The Final “WOTUS” Rule — a Twist or a Tweak?
On January 23, 2020, the new “Waters of the United States” (WOTUS) rule was issued by the US Army Corps of Engineers and the Environmental Protection Agency. It becomes effective 60 days from its publication in the Federal Register, which has yet to occur. The new rule defines “WOTUS” to mean territorial seas, traditionally navigable water bodies, tributaries, lakes and ponds, impoundments of jurisdictional waters, and their adjacent wetlands. It affects several Clean Water Act programs, including Section 404 (wetlands), Section 402 (end-of-the-pipe discharges), and Section 311 (oil and hazardous substance spills).
Regulated wetlands are the most controversial area of this new rule. They are often private lands but are heavily regulated. When proposed in 2019, the rule was to be clear enough for landowners to follow. Now, it is not so clear without fieldwork, although it is less complex than the previous (2015) WOTUS rule. Under the new rule, fieldwork is needed in order to make a wetlands or tributary assessment.
The final rule makes several critical changes from its 2019 proposal. The administration seems to be downplaying these changes, but the future field application of the new rule remains to be seen. Noteworthy changes include the following.
Man-made ditches were not to be regulated unless tidal or navigable. Drainage ditches had been used in the past as a regulatory connection between more distant wetlands and navigable waterways. However, the final rule calls ditches “tributaries” if they pass through wetlands and water flows through them. This continues to potentially expand wetlands regulation. (Tributaries under the proposed rule were to be natural only, not man-made.)

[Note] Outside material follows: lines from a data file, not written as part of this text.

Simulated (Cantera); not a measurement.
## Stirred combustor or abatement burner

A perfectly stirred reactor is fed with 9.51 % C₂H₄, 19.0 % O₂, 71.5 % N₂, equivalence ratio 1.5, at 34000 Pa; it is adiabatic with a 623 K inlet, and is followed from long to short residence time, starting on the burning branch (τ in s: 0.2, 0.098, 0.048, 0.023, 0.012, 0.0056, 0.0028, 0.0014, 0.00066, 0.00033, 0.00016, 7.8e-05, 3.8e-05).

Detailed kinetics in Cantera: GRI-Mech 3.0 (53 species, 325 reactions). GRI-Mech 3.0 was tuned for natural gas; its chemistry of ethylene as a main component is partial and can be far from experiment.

Wetlands, to continue to be regulated, had to be “adjacent” to navigable waterways, which the proposal narrowed to meaning abutting or touching. In the final rule, “adjacent” is expanded to include separation by natural or artificial means, e.g., berms and levees, as long as the wetlands are inundated by the waterway in a typical year, e.g., by culverts, gates, or pumps. This again expands regulations to include more wetlands in their entirety, even if the wetlands are separated by a culverted road. The more ditches are called “tributaries,” the more wetlands near tributaries can be federally regulated.
Ephemeral streams were not to be federally regulated, as they were inundated by rainwater only (using model data). However, an ephemeral break in an otherwise regulated intermittent or perennial tributary continues the regulatory jurisdiction. This new rule covers waters upstream, if water still flows downstream through barriers to a waterway, such as culverts, rocks, debris, a subterranean river, etc.
Possibly ephemeral surface waters may be considered regulated as intermittent, if they are seasonally inundated by more than a direct response to precipitation, e.g., indirectly by groundwater table elevation or snowpack melts. This is an expansion.
As regulated waters expand, more land can be federally regulated. We do not say this potential result is as broad as the now-repealed 2015 WOTUS rule, but it is likely broader than the rule proposed in 2019.
Now, all is not so expansive. The final rule rejects the controversial “significant nexus” test from 2015 and the concurring opinion in the Rapanos v. United States case. Instead, it accommodates the plurality and concurring opinion in Rapanos by expanding jurisdiction somewhat. That test, absent massive wetlands and stream data nationally, was actually too difficult for agencies to fulfill their burden on substantial proof of jurisdiction. Also, the final rule expands the Natural Resources Conservation Service-certified “prior converted cropland” exemption from Section 404, which excludes lands farmed since 1985 from 404 regulation if they have not been abandoned from documented cropping, haying, pasturing, or conservation for five years. Interstate waters, groundwater, and isolated waters such as prairie potholes are also excluded, and are left to states and Indian tribes to regulate.
Prior to undertaking projects, the 2020 final rule should be carefully reviewed.